Return is a show of three artists who mine the things of the world for whispers, hints, stories, and questions. Reuse, for these artists, is the return of materials, things, and objects to this place where we can consider the fractured, not necessarily political, occasionally blunt and basic questions that things can ask of humanity. What does it mean to be ourselves in a world in which we are surrounded by our stuff, and the things and systems that come before and around us? When do we become our uniforms and accessories and when to they become us? What is the difference between how we relate to water when it is in a river, a faucet, a bottle, a bucket or in the blood in our veins? Does how we think of water outside us reflect a change in the way we treat each other? What are the mechanisms by which we make the emotional and truly personal lives we each do, in a drive-through world, in a world between these walls? What does it mean to care for cracks, to listen for the uncomfortable tipping point where the swirl of weather, the hum of the refrigerator, and the sound of one's own breath are indistinguishable?
A brief history of the life of a consumable good in the eye of the beholder, the consumer, me, you or your neighbor in the terms of this show:
The curtain rises with objects on a shelf or in a catalog somewhere, tightly, symbiotically surrounded by the glow of advertising, packaging, salespeople, pop-up windows, and the expectation and desire grows between hype and thing. Sometimes the product and its advertizable accessories feel indivisible as in the case of Coke and bottle, and other products whose packaging is perhaps more valuable or desirable than the thing it contains. Next, during the in-use phase, where an object is needed, even wanted at times, but already receding into the landscape surrounding its use, like camouflage clothing around a soldier's body fades into rock; like a board becomes the wall of a shed that eventually crumbles down among the vines; like a tire loses its identity and becomes the part of a car warranteed to connect seats, engines and radios to 60,000 miles of shimmering asphalt; like a bottle of water or soda becomes a part of the conditions of a particular shape and taste of drinking experience. And after use, what then for things?

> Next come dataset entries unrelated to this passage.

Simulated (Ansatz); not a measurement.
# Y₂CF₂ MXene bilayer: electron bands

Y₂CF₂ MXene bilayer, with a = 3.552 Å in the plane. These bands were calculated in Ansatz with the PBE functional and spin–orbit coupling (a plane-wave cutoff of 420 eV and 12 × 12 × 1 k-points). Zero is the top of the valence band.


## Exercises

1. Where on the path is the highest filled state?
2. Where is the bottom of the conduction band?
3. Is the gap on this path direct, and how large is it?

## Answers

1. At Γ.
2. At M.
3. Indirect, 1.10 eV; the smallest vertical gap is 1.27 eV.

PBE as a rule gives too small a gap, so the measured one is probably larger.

We – individual human beings -- reuse some things, getting personally involved with them. Then again, we throw a lot away. All over the planet, in the recycling bin, in the trash, out the car window, over the bank, in the ocean, in the compost, in burn barrels, and sometimes just by leaving them somewhere in the weather and walking away. Reusing something that has been thrown away or left to rot is like asking a traveler for tales of foreign lands, or a boomerang what the air is like where it's been. What do things experience in their absence from our attention, in their time in the “away” of our throwing?
In this art show, things are not only reused because the artists believe in --and like-- reuse; things are mined for what they can tell us from their period of absence from the apple of our eyes. Perhaps they know what it sounds like when a tree falls and no one is there to hear it, or what turns a leaf takes on its way from branch to curb on a rainy deserted night, or from what horses and beaches come the hairs and sand grains that make for a crack's particular contours as old wall plaster lets loose after decades of tension. Perhaps they know also the passing of feet, tires, shoes over a single piece of ground, of roadside deals, of goodbye kisses, of the vibration of a single drop of oil hitting the asphalt of the road like a strange coming-home.
If there is one simple, persistent rumor that our discarded and reclaimed things speak of, it might be that human decisions and the worlds they make are not always based in a grid of rationality. What we know to work well, like recycling or exercising, is not always what we actually do. This art leaves questions of “doing” to each of us, calling instead for a pause in how we look around us, a return to an experience of the world before our positions and decisions were made, in which to witness the unknowable breadth, irrationality, wildness and multiplicity of this world that is increasingly of our making.